I suspect a lot of what I am about to tell you applies to the company you work for or own. Ambition is important but is rarely the primary driver of growth. I bet the owner of your company is surprised by its size. I bet they set out with a plan and ended up with another.
I am sharing this with you in hopes to encourage someone somewhere to start their own thing, or work towards having some equity in some sort of business…maybe the business that employs you today.
When I started this company at the end of 1999, I did so because I needed a job. The job I had as a rep was in peril. That was reason number one. Reason number two was that I never wanted to do an expense report again. Reason number three was that nobody was going to tell me I couldn’t attend one of my children’s events. They were both in grade-school at the time. I was coaching one of them in sports every season. They were doing cool stuff all the time and I knew this was a one-shot deal. I was going to miss nothing. I missed nothing. I went to everything.
If you notice, there was no desire for un-ending wealth or blind ambition driving the foundation of this business.

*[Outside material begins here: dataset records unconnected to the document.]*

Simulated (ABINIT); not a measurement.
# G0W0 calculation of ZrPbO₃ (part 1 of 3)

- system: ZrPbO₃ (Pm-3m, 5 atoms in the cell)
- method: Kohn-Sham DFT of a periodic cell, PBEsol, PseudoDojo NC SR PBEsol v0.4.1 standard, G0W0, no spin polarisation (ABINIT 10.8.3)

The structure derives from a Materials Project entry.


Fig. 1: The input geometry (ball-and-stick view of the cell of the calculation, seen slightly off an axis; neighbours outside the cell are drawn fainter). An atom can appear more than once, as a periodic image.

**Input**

I was piss-broke most of the time. For some crazy reason I managed to pay for a business coach for the first two years. It turns out that it was a good idea. At the time, she forced me to establish a strategic objective. Keep in mind, my primary income source was selling guitar accessories and microphones to music stores. That was it. My coach came up with a “Shoot the Moon” over the top goal.
I was going to create the first ever national rep firm for music store stuff. That was my strategic objective. The first ever national Music Store Rep Firm.
We wrote that down in 2000. In February of 2000. I remember. My coach’s name was Karen Iwata. She was brilliant.
We are still in business. Our company has changed dramatically. About 20 years ago, I round filed that particular strategic objective. My new objective was “don’t go out of business”. We now have a yet another new objective, but that only gets blurted out after a beer at O’Sullivan’s with you (you know who you are).
Then we got canned by our biggest client. We then turned around and hired two new people, bought two companies, and expanded all over the west. How does that work?
Alan Thiele of PCM marketing told me something about bike racing once. I apply this to everything I do in business. He said, “when you’re feeling your worst on the bike in a race, so is the guy next to you. That is the time to accelerate. When you are feeling you are at your very worst.”
It was probably a quote from some Eddy Merckx or some famous racer, but Alan is the one that said it to me. I owe a lot to Alan.
Today we grow. When I raced mountain bikes, I was in no danger of winning many races. But I was motivated to not DFL. DFL stands for Dead F’ing Last. “Not Losing” is a strong motivator.
Today we grow. We know our competitors are hurting. So are we. The supply chain is punching us in the gut every day. We are constantly innovating and working on crazy change just to stay where we are. We have never worked harder for less. And we have never grown faster. So, we grow for a bunch of reasons. Mostly because we have to, not because we want to.
There is an amazing side effect of the fear of coming in last. We do grow. I get to reach out to new friends and old friends and get closer. Our team grows and I find more folks that can share in this feeling of equity. We grow because that is how we stay alive. Like a tree… but really cool fun tree with a funny newsletter.
We are growing and we are not going to stop. We are looking for people right now. Right now. And we are hurting. Business is difficult and we know there are even more headwinds coming. We don’t care. We are growing because that is the only way to assure not coming in last.
So, if you own your own business, you know what I am saying. You grow because that is what you do.